I make the point that the experience of Evans is incomparable [with today]. The treatment Evans got once he was uncovered was so demonising and horrendous, it’s almost impossible to imagine when we live in the kind of world we live in today, Chesser told Sydney Star Observer.

Chesser pointed out, however, that the past is often misrepresented as a place that was instantly reactive to transgendered people.

The world is so different from what it was, but to see that world as being this wholly repressive, evil place, I think misses a lot of the subtlety that was there as well.

Evans and many other people lived for 20 or 30 years in small communities where there is a lot of evidence to say that their transformation was known of, but often wasn’t pursued in an official way.
Often people didn’t really feel the need to interfere or get the police involved.

Parting with my Sex was launched last week by Lesbian and Gay Archives president Graham Willett at Melbourne’s Hares and Hyenas Bookshop.

Australia is already kind of an inverted place, we’re the bottom of the world, the seasons are inverted, the trees keep the leaves and lose their bark, the black swan and all those kind of tropes. One of the ways people try and fit these revelations in is to say, isn’t Australia a kind of funny place? he said.

Chesser trawled through newspapers, court notes and historical accounts to find the stories.

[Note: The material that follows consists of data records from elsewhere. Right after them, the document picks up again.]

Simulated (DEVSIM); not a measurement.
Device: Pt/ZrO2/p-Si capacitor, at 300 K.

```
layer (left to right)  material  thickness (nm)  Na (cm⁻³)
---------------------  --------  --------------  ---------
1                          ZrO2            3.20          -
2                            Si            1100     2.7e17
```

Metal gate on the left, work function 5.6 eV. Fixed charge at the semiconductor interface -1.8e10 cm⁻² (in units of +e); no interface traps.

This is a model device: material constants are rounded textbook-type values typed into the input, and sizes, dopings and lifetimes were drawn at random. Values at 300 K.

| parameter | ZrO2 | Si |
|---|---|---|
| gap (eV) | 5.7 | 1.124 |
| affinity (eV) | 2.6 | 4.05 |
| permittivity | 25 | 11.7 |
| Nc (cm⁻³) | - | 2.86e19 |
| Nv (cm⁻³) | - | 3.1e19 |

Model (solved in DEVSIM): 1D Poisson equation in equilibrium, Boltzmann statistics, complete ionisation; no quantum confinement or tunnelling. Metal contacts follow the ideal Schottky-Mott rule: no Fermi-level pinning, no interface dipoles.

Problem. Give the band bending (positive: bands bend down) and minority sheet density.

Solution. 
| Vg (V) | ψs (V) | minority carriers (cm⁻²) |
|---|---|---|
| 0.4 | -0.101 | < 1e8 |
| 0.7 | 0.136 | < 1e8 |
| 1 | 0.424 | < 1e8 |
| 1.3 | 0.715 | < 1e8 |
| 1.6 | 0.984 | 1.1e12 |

One of the fascinating things of the project is that I’m looking for something that, in its perfect form, is invisible. I’m only really finding the cases where the intention to live as the other sex or pass as the other sex has come unstuck in some fashion, she said.

People who actually manage to carry it off, well, they’re invisible because no-one’s noticed or nothing has happened to them to come to the attention of newspapers.

info: Parting with my Sex is published by Sydney University Press.